We’ve talked about it so much, that it seems to be reaching the “dead horse” status, but social media is so incredibly important in this day and age for marketing; and I am all over it, well on my way to being a social media queen. Sort of.

See, I love to blog. It is a great way for me to express myself, and to share my knowledge with fledgling authors and self-publishers. Facebook is my forte; I know how to utilize it to my advantage. I rock at Pinterest; it’s way too much fun to even realize how many hours I have been on the site, most of the time. Twitter…. is my social media nemesis. I am still learning, and find myself asking, do I really need to use Twitter?  I’ll admit it. I would love to make up a really great excuse about why we don’t need Twitter, and then run screaming into the hills.

Why don’t I “get” Twitter, like I “get” the rest of social media? No clue. If you figure it out, let me know!

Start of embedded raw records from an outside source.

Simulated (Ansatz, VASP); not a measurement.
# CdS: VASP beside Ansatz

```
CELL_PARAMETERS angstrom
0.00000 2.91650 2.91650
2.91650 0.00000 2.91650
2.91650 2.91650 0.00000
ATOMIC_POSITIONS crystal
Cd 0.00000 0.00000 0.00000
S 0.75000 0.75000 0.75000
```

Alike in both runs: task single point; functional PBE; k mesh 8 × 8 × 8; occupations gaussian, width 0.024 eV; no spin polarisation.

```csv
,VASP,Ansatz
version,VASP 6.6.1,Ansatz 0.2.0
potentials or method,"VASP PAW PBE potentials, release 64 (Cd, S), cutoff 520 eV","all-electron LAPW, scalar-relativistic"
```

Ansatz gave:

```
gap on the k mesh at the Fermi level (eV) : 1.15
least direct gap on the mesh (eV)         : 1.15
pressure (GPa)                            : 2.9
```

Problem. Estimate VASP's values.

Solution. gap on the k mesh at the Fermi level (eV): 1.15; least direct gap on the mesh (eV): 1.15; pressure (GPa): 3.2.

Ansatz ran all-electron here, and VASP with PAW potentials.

What I do know, however, is this: Twitter is incredibly important. It is a simple, uncluttered way to shout out to your audience, and to reach many people. It is a great little piece of social media that allows us to share in an earnest and honest way, while keeping us in check about how wordy we can get. I know this, and I hope that you do too.

It would be easy for me to throw my hands up and say, I still haven’t mastered Twitter, which means that I never will, which means that I should just give up now and move on to something else. That, however, will get me no further ahead than I am right now. I won’t gain anything from this at all.

My point here isn’t to show you that I suck at Twitter. It is to let you know that, if there is a certain aspect that you are struggling with, you aren’t alone. We all have some sort of Achilles’ Heel that haunts our efforts. It is also to keep encouraging you, because, I believe that, if you stick to whatever you are struggling with, and keep persevering through, you can master it.  Someday, I am going to be fantastic at Twitter, and I won’t even remember why I struggled the way that I do now. You will find that success too, if you just stick to it. The stuff that we struggle with the most is the most rewarding when we finally conquer it!